As was mentioned in the start of this post, the defaults of OpenJDK seem sensible and sysinfo should be just fine with a 100-ish megabyte heap. It is not immediately clear if the remaining half of main memory will be sufficient for needs of the rest of the JVM and also the Linux-based operating system, but I think it was simplest to just try this out directly on

While uses a full virtualization mechanism called Firecracker, the deployment is still based on OCI container images. This means that there is quite a lot of freedom on what to use for the Java runtime or other aspects of the environment. The setup tested here is what I would expect to be a typical way to deploy a Clojure program. Both sysinfo and its dependencies are packed into a single 18 megabyte jar file with the uberdeps tool, and this jar file is then stacked on top of a standard OpenJDK 11 base image:

FROM openjdk:11
COPY clj-sysinfo.jar /
CMD ["java", "-jar", "clj-sysinfo.jar"]

After the resulting image is built and deployed on, it is a bit tricky to fully pre-warm the JVM. Again I used drill for this, but it takes a somewhat long time due to the larger latency and my unwillingess to place hundreds of concurrent requests between myself and the compute instance in Frankfurt. Regardless, eventually the instance has processed a few tens of thousands of requests, and it should be safe to assume that at least most of the JIT compilation and other warming-up has happened. In this state, the response from the sys-summary endpoint looks like this:

  "process-id": 515,
  "jvm-nonheap-kib": 56137,
  "jvm-heap": {
    "size-kib": 110912,
    "used-kib": 19282,
    "utilization": 18
  "cpu-seconds": 181.55,
  "linux-mem-available": "76104 kB",
  "process-rss-kib": 151896

The numbers that interest me here are the ones in process-rss-kib and linux-mem-available. Based on the RSS reading of 151896 kibibytes, it seems that the JVM process is utilizing quite a sizeable share of the 226472 kibibytes of memory that the kernel reports as the total memory size on a 256 MB instance. Roughly 76 megabytes is still reported as available, which sounds like plenty of space for any newly introduced demand for physical memory. It is also nice to see that the program that took 230 megabytes on my large system, will utilize quite a bit less on a small one.

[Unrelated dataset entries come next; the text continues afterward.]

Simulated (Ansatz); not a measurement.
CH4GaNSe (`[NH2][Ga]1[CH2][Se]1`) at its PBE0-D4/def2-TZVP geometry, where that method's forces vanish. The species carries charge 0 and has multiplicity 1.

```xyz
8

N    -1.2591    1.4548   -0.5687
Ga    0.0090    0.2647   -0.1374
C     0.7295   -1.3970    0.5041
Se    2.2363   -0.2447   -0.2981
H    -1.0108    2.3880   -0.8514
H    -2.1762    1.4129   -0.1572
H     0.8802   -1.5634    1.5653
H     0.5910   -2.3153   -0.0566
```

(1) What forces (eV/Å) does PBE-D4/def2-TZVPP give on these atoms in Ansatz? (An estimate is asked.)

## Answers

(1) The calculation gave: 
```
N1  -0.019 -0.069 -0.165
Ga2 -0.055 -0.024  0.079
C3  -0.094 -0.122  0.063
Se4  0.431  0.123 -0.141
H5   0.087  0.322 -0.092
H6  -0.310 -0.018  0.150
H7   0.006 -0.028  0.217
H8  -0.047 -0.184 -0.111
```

Without studying further, it seems a bit risky that linux-mem-available is a quantity smaller than the amount of unused heap space. With a smaller heap utilization level, a lot of it is likely not mapped into physical memory. Then if the program happens to need most of the space at some, it might end up starving the operating system. As the amount of unused heap capacity is quite a bit larger than I expect to need, it would seem more robust to perhaps limit the heap size to 50 megabytes, so it is easier to predict what happens if the program in some circumstances exceeds the expected level memory of memory utilization. For my side projects, I think I will just stick with the defaults and see if I actually ever hit a problem with the OS running out available memory.

It seems that compared to the generic performance metrics that cloud providers offer, one gets much better visibility if one queries the kernel and the JVM directly for their memory utilization. The stock monitoring tools on cloud do not typically see inside the JVM at all, and for example would usually simply display that almost all of the main memory is utilized.

Interpreted mode

I did try tweaking many JVM tunables to see how small an RSS sysinfo could have. I got early versions with fewer features running at below 64 megabytes, but there was little reason to artificially limit the size below what it easily available. Limiting the number of threads or really minimizing the heap size have quite lousy returns in memory capacity, compared to the hit on performance and reliability that they have.

The one option of the ones I tried and feel like recommending is to deactivate the JIT compiler infrastructure and run the JVM in interpreter-only mode. The -Xint option does just that. This will also naturally come with a pretty performance penalty, but at least it is simple and the effect on memory use is measured in tens of megabytes. Let’s just try this in the Dockerfile:

FROM openjdk:11
COPY clj-sysinfo.jar /
CMD ["java", "-Xint", "-jar", "clj-sysinfo.jar"]

With this deployed on, the sys-summary looks like this:

  "process-id": 515,
  "jvm-nonheap-kib": 34863,
  "jvm-heap": {
    "size-kib": 110912,
    "used-kib": 21509,
    "utilization": 20
  "cpu-seconds": 114.8,
  "linux-mem-available": "128648 kB",
  "process-rss-kib": 101308

Heap use is again quite similar to the previous case, but the RSS of the process got reduced by 50 megabytes. I did not test this very much, but it seems that this reduces the throughput by a factor somewhere between 5 and 10. The memory headroom certainly does not come free, but this might be a useful option for some low-traffic service that otherwise would not fit.


Based on this anecdotal case, I think that a 256 megabyte compute node should be able to run small Clojure service quite acceptably. If in doubt, set up the service and then monitor the utilization of the JVM heap and the memory stats from the operating system.

The defaults in the OpenJDK JVM are reasonably good. With my particular workload, it might be slightly more ideal to reduce the heap limit. Finding out a more optimized size would require more studying. Maybe the program could be altered so that some endpoint would allow the caller to effect how memory intensive it is to serve the request. Then various tunables could be changed to find settings that maximize the “size” of the request that can be handled.

From this exercise, I got a good refresh on my assumptions on memory requirements of Clojure. Hopefully this encourages others to check their assumptions as well. Especially for non-critical workloads running on pay-as-you-go cloud infrastructure, use of smaller computational resources can save some money every month. On top of this, it seems safe to assume that small instances in general have small environmental footprints as well.